>>96160219 (OP)I've thought about this a fair amount.
Most of the time players do not want to be heavily limited in what they can and cannot do for reasons that don't make immediate sense, and players want to be able to internalise the list of unusual things about the world fairly easily.
Making a fantasy religion or fantasy pantheon good for an RPG is like many other aspects of worldbuilding. You need to have things players can use as shorthand and comparisons for our world, and you shouldn't change everything just for the sake of it.
There is a sliding scale of immersion, and it is not the same for everyone.
I like to use measurements and calendars as an example.

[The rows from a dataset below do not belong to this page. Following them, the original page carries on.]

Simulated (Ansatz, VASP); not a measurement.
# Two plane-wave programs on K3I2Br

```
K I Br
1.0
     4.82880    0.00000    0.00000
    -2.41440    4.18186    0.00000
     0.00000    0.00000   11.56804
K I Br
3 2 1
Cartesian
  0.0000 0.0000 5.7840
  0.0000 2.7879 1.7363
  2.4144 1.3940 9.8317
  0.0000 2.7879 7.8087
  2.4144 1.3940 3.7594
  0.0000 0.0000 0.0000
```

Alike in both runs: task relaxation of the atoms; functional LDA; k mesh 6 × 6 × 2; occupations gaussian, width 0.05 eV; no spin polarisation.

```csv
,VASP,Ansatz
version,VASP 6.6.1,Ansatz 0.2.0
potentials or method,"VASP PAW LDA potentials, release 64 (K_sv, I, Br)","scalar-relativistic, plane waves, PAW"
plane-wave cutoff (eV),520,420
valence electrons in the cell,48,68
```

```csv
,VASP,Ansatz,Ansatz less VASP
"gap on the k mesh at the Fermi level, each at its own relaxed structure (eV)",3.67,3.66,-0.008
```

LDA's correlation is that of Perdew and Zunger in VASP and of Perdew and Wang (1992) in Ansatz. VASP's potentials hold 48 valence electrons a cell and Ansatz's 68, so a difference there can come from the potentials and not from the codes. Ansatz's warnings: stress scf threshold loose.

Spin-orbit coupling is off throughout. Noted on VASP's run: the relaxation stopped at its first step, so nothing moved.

>Calling your months august and october implies the existence of a man namd Augustus and the use of roman numbers (but the moving of those numbers around by the insertion of new months)>having a solar calendar that matches our real one implies things about the planet and the culture>having measurements match real ones, be it metric or imperial, also implies thingsBUT if you demand your players memorise and use a fake calendar of fourteen spanduls each divided into three brepita, a brepit being nine glotha long... your players will be stonewalled by the sheer amount of digesting they need to do of your lore before they start playing.
When a novel presents its lore, it does so as part of a linear story that, ideally, has been calculated to not overwhelm the reader and to introduce things at a reasonable pace. It can also not explain things, let the reader assume or wonder, because the book does not answer questions. A player at your table can put his hand up and say "hey GM, why IS the fourth Spandul called Bogdabriet?"
If you reinvent everything and tell your players the price of entry to your games is digesting a massive loredump, they are gonna be scared off. Everything
>>96160630says is good, drip feed it. You can't pre-prepare it in an ideal order like a novel can, so react to your players instead.